Old photos served as a bridge to connect time of the pass to the present. It has the power to waken significant events of the pass and helps the memory to replay it in our mind. Every time we think of the good old days things of the pass return. Refugees or migrants know it well, especially when they feel homesick or lonely. Things of the pass came to mind and they can see it, feel it and live in that moment.

The disciples of Jesus felt very much the same. They lived with the memory of the good old days when Jesus was with them. The Risen Christ appeared to them in a new form namely a gardener, a pedestrian or a beach stroller. They could not recognize Jesus because their minds recorded the Crucified Christ, not the Resurrection Christ but when He called them by name or reminded them of the pass they had had with Him, their memory flooded back and they encoded the new information and recognized the Risen Christ.

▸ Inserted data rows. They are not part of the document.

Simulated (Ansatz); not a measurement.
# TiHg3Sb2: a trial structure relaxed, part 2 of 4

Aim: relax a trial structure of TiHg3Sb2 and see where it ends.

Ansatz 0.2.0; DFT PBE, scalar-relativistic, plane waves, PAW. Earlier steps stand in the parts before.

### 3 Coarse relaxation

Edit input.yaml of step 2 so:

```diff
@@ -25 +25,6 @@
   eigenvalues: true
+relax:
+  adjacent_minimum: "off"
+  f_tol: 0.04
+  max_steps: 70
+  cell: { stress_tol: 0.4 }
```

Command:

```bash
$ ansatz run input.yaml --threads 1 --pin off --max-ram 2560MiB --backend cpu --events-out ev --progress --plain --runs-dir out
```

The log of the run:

We can make alive many good things in our faith journey, namely the confirmation, first Holy Communion, wedding ceremony or vows because they are important and they remind us of God's grace and love in our lives. Easter is the time to recall these significant events and make them alive in our lives. We give thanks to God for these good moments that we remember and cherish. Memory ties our past with present, and provides a framework for the future and makes us who we are. Memory isn't a "thing" we can touch but rather it is an event actually happening to us personally. What seems to be a single memory is actually a complex construction. When the apostles remembered about the Last Supper their brains retrieve the location, the actions of Jesus, what he said and the reactions from others apostles. Each part of the "Last Supper" came to life from a different region of the brain. The entire image of the "Last Supper" is actively reconstructed. Each time we celebrate the Eucharist we recall the Last Super of Christ in memory of Him. The more you make the faith events alive the more you are at home with God's love and grace.